Family Relationships

Developing family relationships can be a challenge for any family, whether it is a blended family with step-parents, a single parent family, an extended family, or a so-called “normal family” with two parents and one or more children. What is insidious about difficulties with family relationships is that family members often feel that it should be easy to have a functional family life, when in reality, it very rarely is. Here are a few things to consider when it comes to building family relationships.
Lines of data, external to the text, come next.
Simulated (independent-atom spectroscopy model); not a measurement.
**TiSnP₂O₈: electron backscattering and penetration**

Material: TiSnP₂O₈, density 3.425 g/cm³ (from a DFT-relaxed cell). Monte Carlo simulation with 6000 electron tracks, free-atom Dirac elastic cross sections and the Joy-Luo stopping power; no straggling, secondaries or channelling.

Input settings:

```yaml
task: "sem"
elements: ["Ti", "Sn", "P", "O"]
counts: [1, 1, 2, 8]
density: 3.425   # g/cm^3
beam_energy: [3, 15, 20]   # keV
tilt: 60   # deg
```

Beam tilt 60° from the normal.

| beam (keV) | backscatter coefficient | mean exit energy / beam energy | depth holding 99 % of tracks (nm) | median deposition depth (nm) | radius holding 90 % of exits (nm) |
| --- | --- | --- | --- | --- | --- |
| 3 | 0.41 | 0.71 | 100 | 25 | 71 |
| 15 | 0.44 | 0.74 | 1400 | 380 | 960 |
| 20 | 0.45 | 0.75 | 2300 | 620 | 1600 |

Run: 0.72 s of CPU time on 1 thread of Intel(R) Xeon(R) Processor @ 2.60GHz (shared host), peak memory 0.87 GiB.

Every Family Member Is a Different Person

While it is nice to think of a family as a single unit, the reality is that every family member is a different person with their own unique thoughts, feelings, hopes, dreams and fears. It’s natural for parents to assume that their children will have desires in line with their own; when that doesn’t happen, the parents often feel betrayed. Similarly, children may grow up assuming it is their parents’ duty to nurture and support them; if the children’s needs come into conflict with the parents’ wants, they too may feel betrayed. It’s important for each family member to recognize every other member’s autonomy. That doesn’t mean let your kids do whatever they want, or accept it when parents shirk their responsibilities. It simply means that everyone should respect each other as people.

Each Family Member May Have Their Own Issues

None of us can be the perfect parent or child. Unfortunately, some people may have internal issues that are so strong that they interfere with their ability to be part of a supportive family unit. Parents may be narcissistic, insecure or insensitive. Children may be manipulative, apathetic or lazy. Each family member should do the best they can, but recognize that they are limited by what their fellow family members are capable of, and not blame themselves for what they cannot change.

Family Is Forever

Remember that you will probably have your family members with you for your entire life, or a good portion of it. Do your best to be a supportive member of the family, but recognize your limitations and the limitations of fellow family members.